Staying Cool in the Florida Heat – in Ivey Abitz

it is getting to be that time of year in florida that i dread. 

i know this makes no sense at all except maybe to someone who has grown up and lived in this state year in and year out, because it is quite beautiful at the moment. the sun is out and the air is coolish, or at least it isn’t humid yet. the orange blossoms are blooming as are all the citrus trees. so is the jasmine. so why do i dread this time of year? 

because i know in a month it’s going to get hot.  then it will be scorching. then….right around july and august, just when you think it can’t get any hotter – and this gets me every year – it does get just that much hotter. yes, you can fry an egg on the sidewalk. you could burn one on the highway, if there wasn’t so much traffic on u.s. 19, a major highway thru this state. it’s like a highway going right down the middle of shopping centers and strip malls for hundreds of miles. 

so what does this have to do with clothes and design, you might ask? 

you will see quite an array of hot weather fashion here. from polyester with elastic waist pants to loud flower print moo moo’s. i could go on, but you get the picture. i remember the days of straw handbags with shells stuck to them, or woven wood purses with decoupage city scapes painted on them. eek. in some ways, though, i must say i do get a bit nostalgic for the kitschy 50’s and 60’s florida style. even the 40’s. i wasn’t around for most of those decades (maybe one), but it survived here for a long time. i mean, who doesn’t miss the alligator ashtrays and pink flamingo drinking glasses? now it’s just sad, in my opinion. overbuilt, cheap sadness. i even miss the neon and the dinosaurs.  i digress. 

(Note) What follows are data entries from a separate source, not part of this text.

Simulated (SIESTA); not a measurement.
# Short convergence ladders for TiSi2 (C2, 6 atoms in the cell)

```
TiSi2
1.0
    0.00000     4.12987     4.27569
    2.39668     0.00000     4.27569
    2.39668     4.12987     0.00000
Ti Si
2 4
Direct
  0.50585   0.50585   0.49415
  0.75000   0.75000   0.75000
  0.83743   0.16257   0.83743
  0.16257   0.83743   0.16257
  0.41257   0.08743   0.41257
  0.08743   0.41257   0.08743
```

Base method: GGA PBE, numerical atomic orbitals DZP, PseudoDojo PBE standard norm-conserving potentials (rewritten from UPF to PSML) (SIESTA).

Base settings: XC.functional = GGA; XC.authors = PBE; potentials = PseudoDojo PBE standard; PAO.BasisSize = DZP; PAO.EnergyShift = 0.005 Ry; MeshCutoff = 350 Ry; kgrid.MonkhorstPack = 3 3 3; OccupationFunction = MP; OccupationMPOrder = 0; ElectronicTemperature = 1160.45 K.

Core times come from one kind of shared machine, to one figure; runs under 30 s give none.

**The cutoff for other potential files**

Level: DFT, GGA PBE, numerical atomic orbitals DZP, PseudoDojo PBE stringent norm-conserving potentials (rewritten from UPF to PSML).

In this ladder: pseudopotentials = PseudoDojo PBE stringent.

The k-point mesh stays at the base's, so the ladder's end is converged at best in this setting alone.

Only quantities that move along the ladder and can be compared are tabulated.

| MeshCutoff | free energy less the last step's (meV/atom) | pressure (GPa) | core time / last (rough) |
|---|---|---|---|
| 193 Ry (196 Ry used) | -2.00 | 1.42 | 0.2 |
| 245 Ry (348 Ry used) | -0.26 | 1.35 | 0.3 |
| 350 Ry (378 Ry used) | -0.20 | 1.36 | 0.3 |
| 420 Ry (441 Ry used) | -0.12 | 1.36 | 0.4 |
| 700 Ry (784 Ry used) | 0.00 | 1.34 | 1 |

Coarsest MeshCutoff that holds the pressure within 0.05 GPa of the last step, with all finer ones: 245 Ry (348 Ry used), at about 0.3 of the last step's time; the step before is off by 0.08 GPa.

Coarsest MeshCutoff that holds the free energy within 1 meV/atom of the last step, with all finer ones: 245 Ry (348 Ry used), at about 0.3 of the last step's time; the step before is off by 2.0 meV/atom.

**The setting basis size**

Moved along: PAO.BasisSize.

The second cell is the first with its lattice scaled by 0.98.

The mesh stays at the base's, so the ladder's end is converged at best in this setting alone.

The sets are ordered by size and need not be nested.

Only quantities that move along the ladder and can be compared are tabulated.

the point about clothing? 

well, it is also the time of year that i start thinking about what i can possibly wear to stay cool enough that i don’t pass out when i walk out of my house (the heat sometimes literally takes my breath away – it’s like walking into a furnace) but stylish enough that i can still live with myself. this is where Ivey Abitz comes in. sometimes it is difficult to plan a wardrobe under these hot conditions, but not with Ivey Abitz. the process is simple. i know that i will get a fabric book and a look book (i have a special place for all of mine) and the website with all of the new ensembles and separates. 

believe it or not, i can wear (with a heat absorbing tank) the ivey abitz silk spun taffeta in floridian heat. i can wear a bartholdi overlay like a top with nothing underneath-except the tank, otherwise it may be a bit x-rated for me.  back in the day a bathing suit top would have worked….oh to be young again (ewwww i sound like my grandmother-yikes!). but even if 40’s are the new 30’s (that’s plural because i’m over 40) i still can’t bring myself to do it. i never thought it would happen to me (i don’t think anyone ever sees this coming), but it did.  i hate to admit it but there are things that i think might be too young for me. 

god forbid that my father-in-law, who is english, calls me or even thinksmutton dressed as lamb,” in regard to me. it doesn’t really matter because i can’t think of a design in the pack that would make me feel that way (minus the bartholdi overlay w/out a tank under it). Ivey Abitz designs are ageless. 

i can dress (or loan for a very short time) my 15 year old niece (in) something of mine that i would wear and we would both look good. they are neither too old or too young….ageless.  i love it. i like to think of myself that way so there you go. again, i’m off the subject.  i was writing about fabrics and the heat…..so…..let me get back to it.  i am sure everyone reading this knows that natural fabrics are best. they breathe in the heat and are warm in the cold weather.  they look…well, natural.  it doesn’t matter what synthetics are invented – and there even are some good new ones – natural fabrics have that certain quality that is classic in every way. 

in this floridian heat, i can and have worn linen hemstitch jacquard, a silk linen doubleweave, and the ribbed silk linen – all from 2007’s autum 2 collection.  at that time of year, florida is still quite warm, but i can wear them in comfort. i can wear any linen because they are light enough for summer. when it does (finally) get a little cold here, i can layer linen with any of the fabrics – i look for texture because i don’t have to really worry about “warmth fabrics,” they are perfect for our climate in winter.  i do wish i could wear the Ivey Abitz velvets and the wools here, but i can’t remember a winter in recent history where i could wear those fabrics more than once. maybe next year, if they are offered. on the other hand, there is so much in fabric to choose from that i can’t see not being able to find something to work in any climate, in any season, for myself.

Beverly Hills Fashion Primer

When I lived in L.A., I always took it for granted that just about any article of clothing from every major designer was locally available and would probably be showing up on either a classmate or one of their mothers (I grew up in Beverly Hills). It was always fun to see how people interpreted fashion and what they would do to individualize it for themselves. But I noticed that what made the quirky vintage and more unusual pieces exciting to me and my outsider group of friends, just didn’t seem to exist in the high-fashion crowd. The established designer pieces that they wore as a trophy for purposes of exhibition, just didn’t require any personality or creativity. The goal was to look like the runway model or magazine ad. The only thing that was broadcast was the amount of money paid for the item, and the whole process was very outside-in and not inside-out. The hallways at school were miniature runways where most people looked exactly the same and were, for the most part, indistinguishable. A lot of the girls carefully maintained a perpetual state of bulimia in order to properly resemble the models in these clothes, and it was understood by everyone that it was just a normal part of that exclusive subculture, regardless of how screwed up it was in real life.